Headline Reduction In GE Employee Numbers - 10,000, Actual Reduction - 30,000

General Electric releases detailed information on employee numbers only once each year. Details of total, and by segment, employee numbers at end of December 2018 and December 2017, are found in the company's forms 10-K for 2018 and 2017, filed with the SEC on February 26, 2019, and February 23, 2018, respectively.

At year-end 2018, General Electric Company and consolidated affiliates employed approximately 283,000 people, of whom approximately 97,000 were employed in the United States.

At year-end 2017, General Electric Company and consolidated affiliates employed approximately 313,000 persons, of whom approximately 106,000 were employed in the United States.

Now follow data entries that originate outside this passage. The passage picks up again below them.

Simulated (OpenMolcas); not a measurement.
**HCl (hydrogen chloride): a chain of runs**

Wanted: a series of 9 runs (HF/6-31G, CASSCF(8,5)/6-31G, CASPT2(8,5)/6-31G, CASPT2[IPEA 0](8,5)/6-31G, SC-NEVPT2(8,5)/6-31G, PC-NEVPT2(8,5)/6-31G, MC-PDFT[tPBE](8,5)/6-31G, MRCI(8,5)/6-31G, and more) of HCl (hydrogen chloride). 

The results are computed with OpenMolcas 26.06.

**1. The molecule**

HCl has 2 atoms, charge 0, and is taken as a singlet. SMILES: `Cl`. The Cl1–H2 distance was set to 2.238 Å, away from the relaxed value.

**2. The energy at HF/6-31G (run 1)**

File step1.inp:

Much of the 30,000 reduction in employee numbers is due sale of businesses. But there is a lot left unexplained by the reporting.

GE: US Employees Represented By Unions

Per 2017 10-K,

Approximately 8,600 GE manufacturing and service employees in the United States are represented for collective bargaining purposes by one of 9 unions (approximately 41 different locals within such unions). A majority of such employees are represented by union locals that are affiliated with the IUE-CWA, The Industrial Division of the Communication Workers of America, AFL-CIO, CLC. Other GE affiliates are parties to labor contracts with various labor unions, also with varying terms and expiration dates that cover approximately 1,700 employees.

Per 2018 10-K,

Approximately 9,900 GE and GE affiliate manufacturing and service employees in the United States are represented for collective bargaining purposes by a union. A majority of such employees are represented by union locals that are affiliated with the IUE-CWA, The Industrial Division of the Communication Workers of America, AFL-CIO, CLC.

It would appear there has been a net overall reduction of ~400 union employees in 2018. Some of this reduction could be from businesses sold, but there definitely have been cuts. This Schenectady News article dated January 5, 2018 reports, "GE cuts Schenectady workforce again Company says production, supervisory workers affected; sources put total at 130."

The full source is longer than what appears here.